Here is my situation. I have a couple hundred word documents that vary from 5 to 100 pages each. Right now I manually save out each document as html using openoffice then run the html through the HTMLPurifier class to clean it up. In the past we have had someone manually add in a special code every couple pages in the documents between paragraphs where we wanted to split the document into a new "page". For instance my php code might read a 100 page word file converted into html and split it into 50 different html "snippets/pages" based on where the special code was found in the document.
This is becoming very difficult to manage as they are living legal documents that change quite often and the master file has to be changed before it gets split into chapters files which then get the "special code" added to them and we must maintain documents with the codes and without the codes for printing. So basically I need to automatically break apart these files without the aid of someone placing in the special code for page breaks. We realize the page breaks won't always be the best place to logically split but we cannot keep up on the manual process. The only requirement is that we do not break paragraphs.

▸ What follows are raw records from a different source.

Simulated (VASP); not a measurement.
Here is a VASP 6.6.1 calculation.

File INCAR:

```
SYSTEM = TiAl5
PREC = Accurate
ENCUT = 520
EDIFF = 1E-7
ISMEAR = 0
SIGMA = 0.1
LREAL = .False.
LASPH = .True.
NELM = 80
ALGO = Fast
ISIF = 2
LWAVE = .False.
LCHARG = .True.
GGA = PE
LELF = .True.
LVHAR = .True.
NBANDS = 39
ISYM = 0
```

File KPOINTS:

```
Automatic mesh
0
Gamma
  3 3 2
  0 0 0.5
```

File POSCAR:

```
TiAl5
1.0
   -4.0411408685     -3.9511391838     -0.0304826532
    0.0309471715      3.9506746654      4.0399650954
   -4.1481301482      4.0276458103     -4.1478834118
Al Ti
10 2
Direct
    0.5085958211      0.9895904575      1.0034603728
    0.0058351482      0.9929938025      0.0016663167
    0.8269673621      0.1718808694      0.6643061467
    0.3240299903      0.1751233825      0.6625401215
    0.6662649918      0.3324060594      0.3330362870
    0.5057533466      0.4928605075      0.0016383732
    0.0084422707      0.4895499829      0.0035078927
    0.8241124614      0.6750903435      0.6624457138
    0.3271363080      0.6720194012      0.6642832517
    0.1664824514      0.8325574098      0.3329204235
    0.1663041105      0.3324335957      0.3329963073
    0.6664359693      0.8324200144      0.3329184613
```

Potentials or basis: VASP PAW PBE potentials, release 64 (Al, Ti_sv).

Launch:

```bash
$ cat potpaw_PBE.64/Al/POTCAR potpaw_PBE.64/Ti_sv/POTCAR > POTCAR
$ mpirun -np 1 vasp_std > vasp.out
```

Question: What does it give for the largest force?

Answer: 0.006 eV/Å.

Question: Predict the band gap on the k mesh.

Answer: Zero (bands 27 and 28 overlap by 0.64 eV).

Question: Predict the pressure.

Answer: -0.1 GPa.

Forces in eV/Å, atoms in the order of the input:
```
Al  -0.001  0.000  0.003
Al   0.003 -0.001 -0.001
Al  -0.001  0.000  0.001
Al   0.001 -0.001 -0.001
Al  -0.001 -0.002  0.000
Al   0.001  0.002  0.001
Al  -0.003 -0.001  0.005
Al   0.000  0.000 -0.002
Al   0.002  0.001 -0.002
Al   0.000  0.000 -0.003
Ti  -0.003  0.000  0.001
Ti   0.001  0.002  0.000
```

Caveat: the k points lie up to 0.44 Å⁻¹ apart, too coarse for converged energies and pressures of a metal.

So I need code that will be able to say split out roughly 2 document pages of text automatically without breaking paragraphs. If it happens to be 1 to 3 pages in order to not break paragraphs that's fine it just needs to come as close to possible to 2 pages +- without breaking a paragraph. The HTMLPurifier does a pretty good job of making sure there is valid starting/ending tags everywhere.
Does anyone have any suggestions, or links to an article that might go over something like this? It needs to be fully automated, so not manual marks placed in the file to split anything. If you have any suggestions or links to anything helpful please let me know. Thank you for your time.